A Message at Lessons and Carols: The Hope of Advent

 









Our choirmaster, Lee Escandon, recently reminded our youth choir that Lessons and Carols is not an ancient tradition; it is, in fact, quite recent. Yet it remains one of the most beloved.

The Rev. Eric Milner-White, an Anglican priest and chaplain of King’s College, Cambridge, created the service for Christmas Eve 1918. Like so many men of his generation, he returned from the trenches of World War One disillusioned and traumatized. In a season marked by loss and darkness, he sought a simple service that could speak Christian hope into a world depleted of it. And so Lessons and Carols was born.

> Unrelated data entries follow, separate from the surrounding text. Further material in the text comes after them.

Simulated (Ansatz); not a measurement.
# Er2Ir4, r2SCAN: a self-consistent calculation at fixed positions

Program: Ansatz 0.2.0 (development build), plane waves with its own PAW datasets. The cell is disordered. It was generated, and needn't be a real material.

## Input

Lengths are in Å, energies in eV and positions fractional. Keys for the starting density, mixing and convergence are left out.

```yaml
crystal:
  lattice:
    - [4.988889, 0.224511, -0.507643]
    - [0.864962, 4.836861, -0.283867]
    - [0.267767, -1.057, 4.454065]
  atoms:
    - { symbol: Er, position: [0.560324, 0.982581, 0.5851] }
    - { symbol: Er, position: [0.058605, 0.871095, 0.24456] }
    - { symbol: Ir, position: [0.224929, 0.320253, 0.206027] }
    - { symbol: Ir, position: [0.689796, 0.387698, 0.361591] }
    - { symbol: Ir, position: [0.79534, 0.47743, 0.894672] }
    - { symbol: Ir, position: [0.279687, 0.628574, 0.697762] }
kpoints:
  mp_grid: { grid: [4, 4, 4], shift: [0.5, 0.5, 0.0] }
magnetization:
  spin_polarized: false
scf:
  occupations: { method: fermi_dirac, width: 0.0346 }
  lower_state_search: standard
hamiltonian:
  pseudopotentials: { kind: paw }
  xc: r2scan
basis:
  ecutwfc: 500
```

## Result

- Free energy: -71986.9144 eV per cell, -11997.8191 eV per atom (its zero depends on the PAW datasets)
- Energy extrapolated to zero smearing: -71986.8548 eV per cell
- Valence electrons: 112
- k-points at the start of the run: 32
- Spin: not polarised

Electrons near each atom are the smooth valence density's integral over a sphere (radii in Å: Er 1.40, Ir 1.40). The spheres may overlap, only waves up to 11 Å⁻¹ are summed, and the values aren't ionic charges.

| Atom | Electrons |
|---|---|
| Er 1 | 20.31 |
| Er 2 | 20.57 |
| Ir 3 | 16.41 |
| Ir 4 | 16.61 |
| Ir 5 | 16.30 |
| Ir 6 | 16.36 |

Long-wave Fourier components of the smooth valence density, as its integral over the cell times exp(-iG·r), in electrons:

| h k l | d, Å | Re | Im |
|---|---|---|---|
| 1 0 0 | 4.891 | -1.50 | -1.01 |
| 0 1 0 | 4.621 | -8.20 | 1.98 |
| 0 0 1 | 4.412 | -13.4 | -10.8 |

We begin this morning’s service on the threshold of something new. The world of waiting that defined the Old Testament is giving way. The Angel Gabriel appears to the Virgin Mary, likely a teenage girl in a small Judean hill town, and says:

“And, behold, thou shalt conceive in thy womb, and bring forth a son, and shalt call his name Jesus.
He shall be great, and shall be called the Son of the Highest: and the Lord God shall give unto him
the throne of his father David.”

In those words Mary begins to see that everything her ancestors had longed for would come to fulfillment in the child she would bear. Jesus, as the prophets foretold, would be the great liberator from the line of David. The restless hearts of a weary people would find their rest in him. And so it is with us.

Our world, like the world of the prophets and of Saint Mary, is torn by strife. Many of us feel the uncertainty of these days—whether in global conflicts, economic instability, or the relentless churn of the news cycle. Some of us are anxious about the future. I know that I am. Yet the story we tell tonight bids us to hope.

Advent reminds us that even in the midst of hopelessness, God gives us something to hope for. Jesus—the child born to a young mother in Bethlehem in a hastily prepared shelter—is the source and object of all our hopes. Only he loves as we were meant to be loved. As the priest and poet Malcolm Guite writes:

“But the Advent hope – indeed, the Advent miracle – was that this unknowable, unnamable, utterly holy Lord chose out of his own free will and out of love for us to become known: to bear a name and meet us where we are.”

Because God became human, we can see what divine love looks like. It looks like the self-emptying love of Jesus, whose outstretched arms invite us to know him more deeply. In a world marked by uncertainty, one thing remains certain: God loves each and every one of us.

That is the story we tell tonight, and it is worth telling again and again. When Milner-White first introduced Lessons and Carols, the world was reeling from war, loss, and profound instability. In many ways, our own time feels much the same. Yet then—as now—the story of Jesus’ birth offered enduring hope.

As we hear the Scriptures and carols tonight, may that same hope break upon our hearts once more.